Euribor is a key euro benchmark borrowing rate, underpinning about $150 trillion (£113 trillion) of financial products, and the accuracy of the rate is important to maintaining trust in the financial system.

The defendants were charged with dishonestly manipulating the rate for their own benefit between 2005 and 2009.

The SFO sought a retrial of the three former Barclays traders after the jury failed to reach a verdict in July 2018.

At the time, two former Euribor traders were given jail time. Former Deutsche Bank employee Christian Bittar was sentenced to five years and four months.

Philippe Moryoussef, a former Barclays trader, was sentenced to eight years but he remains in France after fleeing the UK last summer. He was tried in absentia.

Brussels-based Euribor, like its Libor counterpart, reflects the cost of borrowing between banks and is set after submitters at a panel of major lenders report their estimated costs of borrowing over various periods to an administrator, who calculates an average.

Prosecutors alleged that the bankers manipulated Euribor by nudging them up or down to benefit trading positions, deliberately ignoring rules that they should be set independently.

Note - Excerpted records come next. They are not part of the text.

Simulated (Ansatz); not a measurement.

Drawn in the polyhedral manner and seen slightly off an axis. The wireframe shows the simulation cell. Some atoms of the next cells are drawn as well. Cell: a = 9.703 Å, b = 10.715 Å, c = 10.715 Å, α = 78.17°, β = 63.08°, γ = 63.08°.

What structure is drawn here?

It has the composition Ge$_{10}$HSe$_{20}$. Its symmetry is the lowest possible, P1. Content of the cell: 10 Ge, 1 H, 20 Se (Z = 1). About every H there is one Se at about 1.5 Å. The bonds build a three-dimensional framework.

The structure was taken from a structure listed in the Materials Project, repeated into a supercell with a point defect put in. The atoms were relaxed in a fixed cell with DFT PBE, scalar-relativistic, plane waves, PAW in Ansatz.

All the former bankers denied any dishonesty, saying they followed instructions and acted openly.

Ten bankers have been acquitted of the SFO charges.

So far 11 powerful banks and brokerages have been fined a total of $9bn to settle rate-rigging allegations in a global investigation.

Barclays paid a $453m fine in 2012, sparking a backlash that forced out former chief executive Bob Diamond and prompted an overhaul of UK rate-setting rules.